Office: McKenna 229
Lauren Shizuko Stone is an Assistant Professor of German whose research and teaching interests include literature and culture from the late 18th to the early 20th centuries and their points of intersection with the German philosophical tradition since Kant. She received her MA at Johns Hopkins University in 2008 and her PhD at New York University in 2013. Her research focuses on representations of marginal figures in quotidian culture, with an emphasis on short format prose (e.g., fragments, letters, short stories, and novellas) produced during the rise and solidification of the bourgeois class. Broadly speaking, her work is animated by an interest in how literature renders a range of intractable philosophical problems through poetic language—from the re-appearance of Leibniz’ monad in early 20th century representations of childhood to the construction of gender in expressions of female same-sex desire before Freud. Recently, her work has ranged in topic from flirtation as a question for ordinary language philosophy to the aesthetic production of the non-traditional “family.” And although her research and teaching draw on philosophical ideas, her methodology consistently combines close readings with cultural and historical context.

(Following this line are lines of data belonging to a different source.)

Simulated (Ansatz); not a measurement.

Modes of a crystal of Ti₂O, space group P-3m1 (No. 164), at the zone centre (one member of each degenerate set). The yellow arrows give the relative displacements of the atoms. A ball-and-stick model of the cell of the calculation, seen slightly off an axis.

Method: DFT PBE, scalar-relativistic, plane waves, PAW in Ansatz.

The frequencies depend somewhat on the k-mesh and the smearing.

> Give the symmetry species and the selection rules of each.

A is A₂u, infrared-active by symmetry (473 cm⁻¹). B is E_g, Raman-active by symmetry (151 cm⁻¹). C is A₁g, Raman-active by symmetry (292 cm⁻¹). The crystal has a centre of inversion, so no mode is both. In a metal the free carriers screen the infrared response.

PUBLICATIONS & CURRENT PROJECTS:
Flirtations: Rhetoric and Aesthetics this Side of Seduction. (Fordham University Press: 2015) Introduction and Co-Editor (with Daniel Hoffman-Schwartz and Barbara Natalie Nagel).
“The ‘Irreducible Double-Stroke’: Flirtation, Felicity, and Sincerity” in Flirtations: Rhetoric and Aesthetics this Side of Seduction. (Fordham University Press: 2015).
"Approximate Family: The Taxonomy of Motherhood in Theodor Storm’s Viola Tricolor” in The Germanic Review, vol 92, no. 1 (2017)
"Beilage zum Brief: On ‘Epistolarity’ and Materiality in Bettine von Arnim’s Die Günderode” in Colloquia Germanica, vol. 47, no. 3 (2017)
Material Worlds - Novelistic Matters of the Nineteenth Century, Special Issue of Colloquia Germanica, vol. 47, no. 3 (2017). Co-edited with Arne Hoecker and Franziska Schweiger.
“Die Kinderstube. The Space of Poesis in Rilke’s Prose Work” on the relationship between representations of ordinary child-like intuition of the home and the poetic imagination.” in German Quarterly (Forthcoming: 2017).
Kinderstuben. The “Small Worlds” of Childhood in Stifter, Rilke, and Benjamin examines tropes of containment and circumscription in representations of childhood spaces. The book argues that these serve as experimental zones for working out the relationship between empirical, everyday experience and synthetic notions such as fantasy, history, or transcendence. (In-progress)
Love Letters: Translating ‘Freundschaft' and ‘Frauenliebe' between Romanticism and Freud on translation, metaphor, and infelicity, in the poetry and letters of the Droste-Schopenhauer circle. (In-Progress).